How to survive a Chinese drinking party

Imagethief is in Shenzhen, supporting a Japanese client company at the Seventh Annual China High Technology Exposition, currently occupying a huge amount of space at one of Shenzhen’s two convention halls (our first taxi driver took us to the wrong convention center this morning). We’re also staying at one of two hotels with nearly identical names, which caused us some problems yesterday. Shenzhen is a confusing town.

It’s extra confusing when you’re drunk. After a hard day’s teeing up interviews for our client with the Chinese media, they invited us to a lavish dinner at the Beihai Fishing Village Restaurant. Like all Asian dinner parties, it was really an excuse to drink ruinously and publicly shame friends and colleagues. A free flow of lethal Chinese brandy and beer was arranged. Thankfully, delicate Japanese sensibilities (I presume) kept baijiu, China’s liver-and brain-dissolving white spirit, off the list.

Despite their often-reported political and cultural schisms, the Japanese and Chinese share one thing in common: they love social drinking. It’s the time when protocol hits the road and everyone becomes loudly friendly, until they pass out. This shared interest notwithstanding, I was interested to see a clear segregation of Japanese executives at one table (with one Japanese speaking Chinese manager) and Chinese and Imagethief at a second table (with two Japanese executives). Given that one Japanese executive at my table spoke both English and Chinese, it may have been simple linguistic segregation rather than some kind of spooky, racial arrangement.

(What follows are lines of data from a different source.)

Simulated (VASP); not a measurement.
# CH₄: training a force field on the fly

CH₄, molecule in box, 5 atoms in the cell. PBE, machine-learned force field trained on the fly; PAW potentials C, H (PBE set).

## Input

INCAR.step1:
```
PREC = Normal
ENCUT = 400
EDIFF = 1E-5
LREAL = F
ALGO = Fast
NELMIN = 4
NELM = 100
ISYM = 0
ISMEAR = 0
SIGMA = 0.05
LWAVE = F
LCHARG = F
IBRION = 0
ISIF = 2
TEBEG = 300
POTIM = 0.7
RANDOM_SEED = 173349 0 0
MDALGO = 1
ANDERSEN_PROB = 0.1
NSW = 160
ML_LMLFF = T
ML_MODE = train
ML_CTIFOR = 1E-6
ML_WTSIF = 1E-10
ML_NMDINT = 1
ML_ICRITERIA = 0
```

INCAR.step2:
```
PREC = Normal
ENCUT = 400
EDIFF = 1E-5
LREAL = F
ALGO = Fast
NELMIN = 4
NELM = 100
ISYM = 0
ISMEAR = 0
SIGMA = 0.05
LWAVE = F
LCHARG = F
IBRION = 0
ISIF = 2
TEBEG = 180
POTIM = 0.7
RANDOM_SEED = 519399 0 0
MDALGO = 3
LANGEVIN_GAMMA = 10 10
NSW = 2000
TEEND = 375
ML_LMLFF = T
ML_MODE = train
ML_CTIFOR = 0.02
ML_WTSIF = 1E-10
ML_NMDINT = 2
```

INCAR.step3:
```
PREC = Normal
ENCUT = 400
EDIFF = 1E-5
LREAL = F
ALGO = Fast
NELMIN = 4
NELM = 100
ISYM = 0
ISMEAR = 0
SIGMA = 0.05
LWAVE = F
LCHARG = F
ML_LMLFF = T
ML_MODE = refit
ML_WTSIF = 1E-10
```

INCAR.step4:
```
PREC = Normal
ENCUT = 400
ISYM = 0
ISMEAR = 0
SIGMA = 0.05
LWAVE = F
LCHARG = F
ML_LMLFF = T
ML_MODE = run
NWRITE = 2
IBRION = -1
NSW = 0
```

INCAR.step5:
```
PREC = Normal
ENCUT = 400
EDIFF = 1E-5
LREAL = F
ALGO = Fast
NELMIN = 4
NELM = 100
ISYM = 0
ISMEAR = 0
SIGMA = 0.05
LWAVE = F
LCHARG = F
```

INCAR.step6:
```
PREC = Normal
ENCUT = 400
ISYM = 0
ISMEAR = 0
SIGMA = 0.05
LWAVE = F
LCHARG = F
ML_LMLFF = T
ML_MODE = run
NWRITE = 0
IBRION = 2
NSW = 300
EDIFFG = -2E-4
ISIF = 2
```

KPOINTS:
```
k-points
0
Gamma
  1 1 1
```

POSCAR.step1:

The national table arrangements didn’t stop much cordial toasting back and forth. Yours truly was seated next to a young Chinese executive who spoke passable English and was both friendly and, apparently, interested in seeing exactly how much alcohol would go down an American’s throat before his head exploded.

I learned a valuable lesson tonight. These kinds of ganbei toast-o-ramas are not tests of your drinking abilities. They are tests of your wits. The contest is not who can drink the most or hold their liquor the best. The test is who can slyly cajole his friends and colleagues into drinking more than he does. It’s all about duplicity, challenges, evasions, filling the glasses of people in the bathrooms, and gentle belittlement to encourage people to risk alcohol poisoning.

Imagethief is a quick study. I rapidly sent my brandy glass away, as just having it in front of me was going to result in my painful and premature death. I also never let the waitress fill my beer glass more than halfway, and often stopped her at a third. That way I was never far from a gan bei (dry glass). I went over and toasted the other table as a group to pre-empt them coming over and toasting me one by one (the lone white boy is always a toast-magnet). Finally, I drank 1.5 liters of water during the evening, in addition to my liquor, as good hydration helps to mitigate both drunkenness and, especially, hangovers.

While I was employing these tactics I observed various other forms of duplicity, including toasting beer against brandy; diluting beer with water; toast deflection (finding someone more worthy of a toast than you  – this often victimized the women) and, the coup de grace, one Japanese executive actually pretending to be passed out at the table. He somehow managed a miraculous recovery when it was time to walk to the bus.

I figure I earned a B- for my performance. I was called out for sending my brandy glass back after three shots, but managed to go toast-for-toast with my beers and sacrificed only a moderate amount of face. One Chinese executive who upbraided me for quaffing water was doing the same thing ten minutes later. I was never caught dumping or cutting liquor, and I never shied from a toast that was offered me. I am still sober enough to write this, and should be borderline functional tomorrow. Which, in PR, is par for the course.

But I’ll probably be sleeping in the bathroom tonight as I get rid of that liter and a half of water. Nothing in this world comes free.

Coda: It is now the next morning. There is nothing sadder than a bunch of hung-over executives slinking around an incredibly noisy and hot convention floor. That might be the definition of hell.